But one day I do hope to do a directorial breakdown blog post of Some Came Running ...
Peter, long time no see! Where is your review (going to be) published?
"...does every discussion of a VM-helmed film need its central thesis to be, 'These are the ways in which Minnelli achieved greatness'?"
Well, maybe...
Seriously, Zach, no--but it somewhat undermines even a piece as insightful as Durgnat's to leave him out to the extent he does. When he wrote on BELLS ARE RINGING, the film had enjoyed little appreciation, and it still doesn't have enough, especially as the Minnelli film that it so profoundly is. Remember that for me, this is not some minor Minnelli to be taken up for other purposes but, if I had to choose, my favorite of all of them. And I've spent a lot of time with all of them.

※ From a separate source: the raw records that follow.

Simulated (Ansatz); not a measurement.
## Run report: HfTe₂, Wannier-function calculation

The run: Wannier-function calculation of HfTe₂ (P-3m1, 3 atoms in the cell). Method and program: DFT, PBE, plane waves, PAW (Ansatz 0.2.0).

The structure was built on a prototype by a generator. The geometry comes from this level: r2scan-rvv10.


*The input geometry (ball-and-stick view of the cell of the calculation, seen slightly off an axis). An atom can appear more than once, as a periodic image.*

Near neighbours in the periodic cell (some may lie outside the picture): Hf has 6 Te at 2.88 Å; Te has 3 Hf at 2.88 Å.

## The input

There's a line somewhere in Durgnat about how many dreamers and artists there are in the film (sorry I didn't read through to quote what he said on this exactly). That's very true--who else would have as much affinity for these characters as Minnelli. The material about communication you rightly find interesting came with Comden and Green's witty script (and I treasure these writers by the way--no way I would ever want to say anything to diminish them), but the "artist of life" that Ella Peterson is, who lights up the endlessly beautiful images of the film (so many in graceful long takes), could only have this much magic in a Minnelli film. And there is a warmth and enjoyment of the other characters and the ambiance of the film that are all his as well, and an effortless synthesis, as always with Minnelli (and especially in this peak period of his career) in the way the real and the artificial combine to make the world of the film.
I realize you were seeing it for the first time, and I've seen it a lot, so maybe that's why I'm sensitive to certain things. For one example, for each new day/new Ella adventure, she puts fresh flowers of different colors on the switchboard, even though the place is kind of threadbare. There's a vision in that--it's the directors as well as hers. I find it very moving.
My first post was not to criticize Durgnat's piece in any event. Since you had just seen it and had such a warm reaction, and I'm interested in your responses, I was just sorry you hadn't said more yourself.
Interesting in view of your reply is the fact that my first substantial piece ever written years back was on SOME CAME RUNNING. There were a lot of good reasons for that, and I've always felt close to that film too. I'll certainly look forward to anything you ever write about it here or anywhere else.
Meantime, BELLS ARE RINGING passed its 50th anniversary in the past year, and it's been just about that long since I first saw it. So maybe it's good to throw a few extra kind words its way right now.
Thanks for the comments, Blake - very open & insightful. I look forward to growing with Bells Are Ringing on subsequent reviewings ...
As for Some Came Running, I don't know exactly when I'll get around to that, but there should be a little something-something soon inspired by The Band Wagon. Maybe it's Minnelli season here at EL!